The book opens with him attending to his geranium whilst the town prepares to fight for the Duke of Monmouth. He wants no part in the rebellion, but whilst attending to some of the rebels wounded at the Battle of Sedgemoor, Peter is arrested. During the Bloody Assizes, he is convicted by the infamous Judge Jeffreys of treason on the grounds that "if any person be in actual rebellion against the King, and another person—who really and actually was not in rebellion—does knowingly receive, harbour, comfort, or succour him, such a person is as much a traitor as he who indeed bore arms."
The sentence for treason is death by hanging, but King James II, for purely financial reasons has the sentence for Blood and other convicted rebels commuted to transportation to the Caribbean, where they are to be sold into slavery.
Upon arrival on the island of Barbados, he is bought by Colonel Bishop, initially for work in the Colonel's sugar plantations but later hired out by Bishop when Blood's skills as a physician prove superior to those of the local doctors.
When a Spanish force attacks and raids the town of Bridgetown, Blood escapes with a number of other convict-slaves (including former shipmaster Jeremy Pitt, the one-eyed giant Edward Wolverstone, former gentleman Nathaniel Hagthorpe, former Royal Navy petty officer Nicholas Dyke and former Royal Navy master gunner Ned Ogle), captures the Spaniards' ship and sails away to become one of the most successful pirates/buccaneers in the Caribbean, hated and feared by the Spanish.

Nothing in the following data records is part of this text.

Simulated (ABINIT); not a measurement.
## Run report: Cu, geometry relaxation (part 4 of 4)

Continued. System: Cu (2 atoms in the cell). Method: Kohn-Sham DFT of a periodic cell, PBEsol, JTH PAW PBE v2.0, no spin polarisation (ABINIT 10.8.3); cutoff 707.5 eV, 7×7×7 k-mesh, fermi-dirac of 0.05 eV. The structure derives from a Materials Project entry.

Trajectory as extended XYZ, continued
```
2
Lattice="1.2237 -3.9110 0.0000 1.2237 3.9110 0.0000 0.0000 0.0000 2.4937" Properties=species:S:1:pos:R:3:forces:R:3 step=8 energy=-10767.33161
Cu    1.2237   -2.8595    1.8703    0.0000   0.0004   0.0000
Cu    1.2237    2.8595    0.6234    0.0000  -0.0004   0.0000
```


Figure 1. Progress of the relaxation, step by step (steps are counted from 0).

After the Glorious Revolution, Blood is pardoned, and as a reward for saving the colony from the French, ends up as governor.
While Blood is a fictional character, much of the historical background of the novel is based on fact. The Monmouth rebels were sold into slavery as described in the book; and the shifting political alliances of the Glorious Revolution of 1688 are used in the novel as a plot device to allow Blood's return to respectability.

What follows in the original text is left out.